[Date Prev][Date Next][Thread Prev][Thread Next][Date Index][Thread Index]
Re: [Qemu-devel] QEMU terminates during reboot after memory unplug with
From: |
Igor Mammedov |
Subject: |
Re: [Qemu-devel] QEMU terminates during reboot after memory unplug with vhost=on |
Date: |
Thu, 14 Sep 2017 10:59:05 +0200 |
On Thu, 14 Sep 2017 13:48:26 +0530
Bharata B Rao <address@hidden> wrote:
> On Thu, Sep 14, 2017 at 10:00:11AM +0200, Igor Mammedov wrote:
> > On Thu, 14 Sep 2017 12:31:18 +0530
> > Bharata B Rao <address@hidden> wrote:
> >
> > > Hi,
> > >
> > > QEMU hits the below assert
> > >
> > > qemu-system-ppc64: used ring relocated for ring 2
> > > qemu-system-ppc64: qemu/hw/virtio/vhost.c:649: vhost_commit: Assertion `r
> > > >= 0' failed.
> > >
> > > in the following scenario:
> > >
> > > 1. Boot guest with vhost=on
> > > -netdev tap,id=mynet0,script=qemu-ifup,downscript=qemu-ifdown,vhost=on
> > > -device virtio-net-pci,netdev=mynet0
> > > 2. Hot add a DIMM device
> > > 3. Reboot
> > > When the guest reboots, we can see
> > > vhost_virtqueue_start:vq->used_phys getting assigned an address that
> > > falls in the hotplugged memory range.

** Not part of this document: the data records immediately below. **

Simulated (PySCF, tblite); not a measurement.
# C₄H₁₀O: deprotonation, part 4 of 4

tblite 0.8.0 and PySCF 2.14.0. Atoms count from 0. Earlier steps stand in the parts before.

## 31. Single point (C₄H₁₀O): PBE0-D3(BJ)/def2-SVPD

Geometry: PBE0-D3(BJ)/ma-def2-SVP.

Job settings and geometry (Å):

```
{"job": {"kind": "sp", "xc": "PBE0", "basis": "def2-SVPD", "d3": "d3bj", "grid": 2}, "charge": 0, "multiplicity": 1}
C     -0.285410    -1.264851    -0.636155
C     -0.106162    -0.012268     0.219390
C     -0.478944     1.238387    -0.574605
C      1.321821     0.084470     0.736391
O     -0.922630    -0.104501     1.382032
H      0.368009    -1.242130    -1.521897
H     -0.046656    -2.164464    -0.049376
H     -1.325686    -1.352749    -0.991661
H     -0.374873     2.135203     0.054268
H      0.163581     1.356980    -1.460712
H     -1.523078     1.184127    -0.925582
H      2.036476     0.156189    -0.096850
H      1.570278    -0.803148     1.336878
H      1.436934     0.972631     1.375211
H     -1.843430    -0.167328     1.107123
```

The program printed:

> > > 4. Remove the DIMM device
> > > Guest refuses the removal as the hotplugged memory is under use.
> > > 5. Reboot
> >
> > > QEMU forces the removal of the DIMM device during reset and that's
> > > when we hit the above assert.
> > I don't recall implementing forced removal om DIMM,
> > could you point out to the related code, pls?
>
> This is ppc specific. We have DR Connector objects for each LMB (multiple
> LMBs make up one DIMM device) and during reset we invoke the
> release routine for these LMBs which will further invoke
> pc_dimm_memory_unplug().
>
> See hw/ppc/spapr_drc.c: spapr_drc_reset()
> hw/ppc/spapr.c: spapr_lmb_release()
>
> >
> > > Any pointers on why we are hitting this assert ? Shouldn't vhost be
> > > done with using the hotplugged memory when we hit reset ?
> >
> > >From another point of view,
> > DIMM shouldn't be removed unless guest explicitly ejects it
> > (at least that should be so in x86 case).
>
> While that is true for ppc also, shouldn't we start fresh from reset ?
we should.
when it aborts vhost should print out error from vhost_verify_ring_mappings()
if (r == -ENOMEM) {
error_report("Unable to map %s for ring %d", part_name[j], i);
} else if (r == -EBUSY) {
error_report("%s relocated for ring %d", part_name[j], i);
that might give a clue where that memory stuck in.
Michael might point out where to start look at, but he's on vacation
so ...
> Related comment from hw/ppc/spapr_drc.c: spapr_drc_reset()
>
> /* immediately upon reset we can safely assume DRCs whose devices
> * are pending removal can be safely removed.
> */
> if (drc->unplug_requested) {
> spapr_drc_release(drc);
> }
>
> So essentially in the scenario I listed, the unplug request is rejected
> by the guest, but during next reboot, QEMU excersies the above code
> and removes any devices (memory, CPU etc) that are marked for removal.
I'd remove pending removal on reset for DIMM/CPU if it's acceptable from
PPC HW pov.
>
> Regards,
> Bharata.
>